Hacker News new | ask | show | jobs
by jabl 2663 days ago
> The other pieces -- not really sure what you're getting at.

What I'm getting at is setting up clusters larger than what you can fit behind a single switch. So you'll want e.g. a CLOS fabric with multipathing (the typical IB setup, FWIW). As Trill and SPB seem pretty dead, it seems the momentum is to do the multipathing at the L3 level, using the aforementioned EPVN+VXLAN+BGP, or something similar.

1 comments

You really don't need EVPN+VXLAN though. (And if you do need it I recommend finding a way to not need it.)
You mean you have separate subnets for each leaf switch, and then BGP or such for multipath routing between the leaf and spines? Sure, but what about subnet-level services like DHCP & PXE? Sounds cumbersome if you have to replicate that across all your leaf switches?

Or maybe you could do one "provisioning and admin" VLAN that spans the entire cluster and which uses spanning tree, and then the high-performance RDMA stuff uses the per-leaf VLAN's and L3 multipath routing? Is that simpler and better performing that EVPN + VXLAN?

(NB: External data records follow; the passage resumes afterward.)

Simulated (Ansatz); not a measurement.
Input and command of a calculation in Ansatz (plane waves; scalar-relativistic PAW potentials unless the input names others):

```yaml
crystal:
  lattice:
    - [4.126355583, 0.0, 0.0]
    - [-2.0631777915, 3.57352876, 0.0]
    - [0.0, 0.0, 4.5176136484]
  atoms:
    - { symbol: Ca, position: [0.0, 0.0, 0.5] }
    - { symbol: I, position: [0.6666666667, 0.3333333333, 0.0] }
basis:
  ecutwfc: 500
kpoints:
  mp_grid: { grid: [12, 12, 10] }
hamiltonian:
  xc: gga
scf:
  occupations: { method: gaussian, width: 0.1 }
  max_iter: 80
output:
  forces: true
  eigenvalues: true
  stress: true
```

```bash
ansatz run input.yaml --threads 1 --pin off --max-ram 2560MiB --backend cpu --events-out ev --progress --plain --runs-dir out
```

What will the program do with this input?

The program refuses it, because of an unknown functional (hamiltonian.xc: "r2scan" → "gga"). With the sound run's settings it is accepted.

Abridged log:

What is the routing latency on such BGP setups BTW? I find it hard to image you can get even close to eth (not to mention IB!) L2 latencies? Or can the fast paths be done in hw (or FPGA's)?

Yes, a subnet per rack is a best practice. Often people DHCP & PXE over the 1G out-of-band network which is dumb L2.

In most ASICs everything is the same latency since packets go through the whole pipeline whether they use all the functionality or not. Anyway, the latency of plain routing would have to be equal or faster than VXLAN encap + routing.